Domestic rabbits can be raised outdoors or indoors. Housing for rabbits range from outdoor hutches, to indoor cages, to the free run of the home. Whichever option is most suitable for your home and rabbit, all should provide a shelter from extreme weather conditions and predators as well as a resting retreat.
Outdoor rabbits are usually housed in large hutches made of wood or metal, or wire cages. Hutches can be quite expensive. The wire cage, although not as good in terms of protecting and providing comfort for your rabbit, is a cheaper option. Most rabbit owners prefer wooden hutches as metal ones tend to become quite hot in summer. Rabbits are susceptible to heat stress and as they do not sweat or pant, the only way they cool down is through their ear veins, which is often not sufficient in the heat of the summer sun. Therefore, it is important that the hutch or cage is sheltered somehow.
An outdoor hutch should be divided into two connecting areas. One area with a wire mesh door to allow light and air through, and also to prevent bugs such as mosquitoes from biting your rabbit. The other area should provide weather protection against the sun, cold, wind or rain. Most hutches and some cages will have a hinged door at the top to allow easy access for cleaning. The floor of the hutch or cage should be covered with straw to provide cushioning and warmth for your rabbit. A solid board or rug can be put in cages to avoid your rabbit’s feet being caught in the wire. The hutch or cage should be raised off the ground and secured from cats, dogs and predators in your surroundings.
The size of the hutch or cage depends on the size of your rabbit (fully grown), the number of rabbits you intend to keep in the housing and how much time they spend in it. The larger the housing the better it is for your rabbit/s.
Indoor rabbits should never be kept completely confined to a cage. Exercise is vital for the rabbit’s health. All too often we hear well meaning but poorly informed people describe rabbits as easy to keep because “they can be caged and don’t take up much space!”. This idea has led to many rabbits being caged for most of their lives with the distinct possibility of developing both physical and behavioral disorders. They are designed to run and jump and move about a large area.

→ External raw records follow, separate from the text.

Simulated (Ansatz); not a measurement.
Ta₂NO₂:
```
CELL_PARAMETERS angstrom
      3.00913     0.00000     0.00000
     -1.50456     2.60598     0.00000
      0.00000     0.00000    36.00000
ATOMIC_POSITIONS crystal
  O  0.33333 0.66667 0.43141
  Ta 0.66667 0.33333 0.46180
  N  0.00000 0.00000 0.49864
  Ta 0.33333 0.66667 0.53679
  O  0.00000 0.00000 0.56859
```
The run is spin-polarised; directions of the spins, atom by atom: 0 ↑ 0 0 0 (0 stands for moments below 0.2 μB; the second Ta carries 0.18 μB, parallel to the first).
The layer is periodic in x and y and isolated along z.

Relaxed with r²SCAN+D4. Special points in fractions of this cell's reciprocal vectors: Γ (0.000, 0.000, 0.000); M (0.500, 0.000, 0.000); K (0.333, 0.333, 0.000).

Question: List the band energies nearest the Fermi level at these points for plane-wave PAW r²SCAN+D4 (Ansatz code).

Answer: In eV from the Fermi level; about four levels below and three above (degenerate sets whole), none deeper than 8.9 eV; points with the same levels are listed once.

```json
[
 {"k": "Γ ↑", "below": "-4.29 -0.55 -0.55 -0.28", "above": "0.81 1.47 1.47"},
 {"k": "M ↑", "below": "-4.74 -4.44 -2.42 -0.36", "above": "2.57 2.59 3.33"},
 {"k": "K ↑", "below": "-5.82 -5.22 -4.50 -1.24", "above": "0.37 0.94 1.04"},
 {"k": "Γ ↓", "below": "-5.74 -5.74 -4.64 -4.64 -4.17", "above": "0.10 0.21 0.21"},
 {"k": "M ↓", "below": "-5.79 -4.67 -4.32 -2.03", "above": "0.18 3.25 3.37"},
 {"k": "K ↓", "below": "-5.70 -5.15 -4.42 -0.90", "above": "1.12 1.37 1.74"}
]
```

Indoor rabbits can be housed in an indoor hutch or cage. A wooden or metal hutch is suited for indoors too but are not necessary. A simple cage with a solid base and lots of straw is just as good.
If you let your rabbit run loose around the house, make sure you supervise your rabbit and “rabbit-proof” the areas and things that they cannot have access to. Things such as electrical cords and access to any nice furniture should be restricted as rabbits like to chew. They like to chew a lot and will slice through cables quicker than you might expect.
Litter box training / House training
Rabbits can be litter box trained relatively easily but it must begin right away. When beginning training, confine your pet in a small area, either in a cage or a blocked off section of the room, and place a litter box in the corner. Try to pick the corner your pet has already used for his/her toilet or move the box if you notice the rabbit going somewhere else. Make sure the sides of the box are low enough so that your pet can get in and out easily. It is helpful to put some droppings in the litter box. It is also helpful to put some hay in the box to encourage defecation as rabbits usually pass stool while they are eating. In exercise areas, provide one more litter box than the normal number of rabbits you have and put newspaper or plastic under the litter box to protect your floors from accidents. Never punish your pet while in the litter box or for accidents. This only hurts your relationship as rabbits do not respond to punishment as some pets do.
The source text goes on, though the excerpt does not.